New SCARABEUS paper discusses the benefits brought about by the utilization of Carbon Dioxide mixtures in supercritical power cycles applied to Concentrated Solar Power plants
The SCARABEUS consortium (University of Seville, University of Brescia, Politecnico di Milano and LEAP) has just published in Energy journal their recent research in the area of cycle performance. This research paper provides a through analysis of the underpinning reasons why the utilization of mixtures enables higher maximum (thermal) efficiency and it also reveals the best combinations of cycle layout and working fluid composition.
The paper, whose abstract is pasted below, is now available in Open Access on the publisher’s website (link). Check it out now!
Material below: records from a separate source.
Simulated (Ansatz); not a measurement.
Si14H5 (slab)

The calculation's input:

The present paper explores the utilisation of dopants to increase the critical temperature of Carbon Dioxide (sCO2) as a solution towards maintaining the high thermal efficiencies of sCO2 cycles even when ambient temperatures compromise their feasibility. To this end, the impact of adopting CO2-based mixtures on the performance of power blocks representative of Concentrated Solar Power plants is explored, considering two possible dopants: hexafluorobenzene (C6F6) and titanium tetrachloride (TiCl4). The analysis is applied to a well-known cycle -Recuperated Rankine- and a less common layout -Precompression-. The latter is found capable of fully exploiting the interesting features of these non-conventional working fluids, enabling thermal efficiencies up to 2.3% higher than the simple recuperative configuration. Different scenarios for maximum cycle pressure (250–300 bar), turbine inlet temperature (550–700ºC) and working fluid composition (10–25% molar fraction of dopant) are considered. The results in this work show that CO2-blends with 15–25%(v) of the cited dopants enable efficiencies well in excess of 50% for minimum cycle temperatures as high as 50ºC. To verify this potential gain, the most representative pure sCO2 cycles have been optimised at two minimum cycle temperatures (32ºC and 50ºC), proving the superiority of the proposed blended technology in high ambient temperature applications.